University Lecture
In her University Lecture, the BU professor shared her experience growing up and how it shaped her understanding of the much-debated framework
In some circles, critical race theory, or CRT, is a four-letter word. The legal framework—which posits that racist laws, policies, and regulations have been woven into social institutions in the United States—has been distorted by some politicians and pundits who use it as a bludgeon against any curriculum, book, or law that gives even a passing glance at racism in this country. If CRT is a door, open to examining the consequences of the nation’s fraught history, there are many who seek to slam it shut. Forever.
But to Boston University School of Law Professor Jasmine Gonzales Rose, CRT is not a divisive framework, it’s actually a unifying concept. Rose—who is also LAW’s associate dean for equity, justice, and engagement—expanded upon the roots of and challenges to critical race theory, as well as her relationship to it, during the annual University Lecture November 29.

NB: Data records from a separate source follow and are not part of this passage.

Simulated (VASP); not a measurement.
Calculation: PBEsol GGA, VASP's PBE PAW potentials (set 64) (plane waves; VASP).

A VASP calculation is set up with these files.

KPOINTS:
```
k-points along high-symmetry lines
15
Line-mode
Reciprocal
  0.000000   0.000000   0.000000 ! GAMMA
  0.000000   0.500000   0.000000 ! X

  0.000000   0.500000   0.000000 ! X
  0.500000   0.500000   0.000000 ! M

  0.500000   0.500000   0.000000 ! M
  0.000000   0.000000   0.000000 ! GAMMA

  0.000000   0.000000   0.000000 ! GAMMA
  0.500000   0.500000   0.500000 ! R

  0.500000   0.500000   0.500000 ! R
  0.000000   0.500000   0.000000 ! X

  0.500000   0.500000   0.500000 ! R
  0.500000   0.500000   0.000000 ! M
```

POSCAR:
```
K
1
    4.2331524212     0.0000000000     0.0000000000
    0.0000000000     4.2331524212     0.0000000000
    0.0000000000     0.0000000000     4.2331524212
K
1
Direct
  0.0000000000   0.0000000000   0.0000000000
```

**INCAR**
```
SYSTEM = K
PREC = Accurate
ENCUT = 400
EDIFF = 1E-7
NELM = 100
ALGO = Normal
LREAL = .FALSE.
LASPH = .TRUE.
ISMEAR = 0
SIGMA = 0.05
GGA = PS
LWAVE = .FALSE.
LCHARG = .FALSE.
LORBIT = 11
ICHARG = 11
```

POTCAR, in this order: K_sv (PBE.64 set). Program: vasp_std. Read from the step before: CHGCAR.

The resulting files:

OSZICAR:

CRT, Rose said to a nearly full house at the Tsai Performance Center, is about love.
“What I learned from critical race theory is this idea of seeing our humanity, our collective humanity, in a time of geopolitical crisis,” she said. “People are suffering in our communities, they’re suffering in our classrooms, and it’s about tending to that suffering. Looking for the cause of that suffering and ways to deconstruct the subordination, how can we reflect, to do better? How can we repeat this [process] over and over?”
Rose’s University Lecture, titled Unifying Concepts: Critical Race Theory, Academic Freedom of Speech, and Democracy was in turns thought-provoking, funny, and educational. Kenneth Freeman, BU president ad interim, described it as “inspiring, informative, and questioning,” in his remarks after the lecture.
It also represents the latest in a storied tradition at the University: the lecture series was established in 1950 and honors members of the BU faculty engaged in outstanding research. Faculty tapped to deliver the lecture over the years have represented the full spectrum of disciplines at BU and share a common commitment to excellence in scholarly inquiry and discovery.
“An expression I’ve never understood is when people say they’re ‘honored and humbled,’ because I would think, you’re ‘honored, you’re not humbled!’ But let me tell you, I understand that tonight,” Rose said, thanking the many students, colleagues, and mentors she’s learned from over the course of her career.
“[As] someone who experienced housing insecurity, food insecurity, who dropped out of the seventh grade, how am I here today? Well, my journey is untraditional,” she said, “but it’s also what really brought me to critical race theory. I questioned injustice around me, and I was given an opportunity to have a language to understand these experiences. This language was through CRT.”
Throughout her lecture, she explored the myriad ways race and racism sneak into the legal system—whether through discrimination against potential jurors who are bilingual or speak English with an accent, or through the legacy of 18th- and 19th-century “race-based witness competency rules” that prohibited “people of color from testifying” against a white person, or in some cases, altogether.
“One of the things I’ve been really interested in during my career is asking: is there a dual race evidentiary system? Did that continue in some way today? Do people of color carry an unfair evidentiary burden? In my scholarship, I argue in some ways, they do,” Rose said.
One way this added burden plays out is in proving even the existence of racism, she said.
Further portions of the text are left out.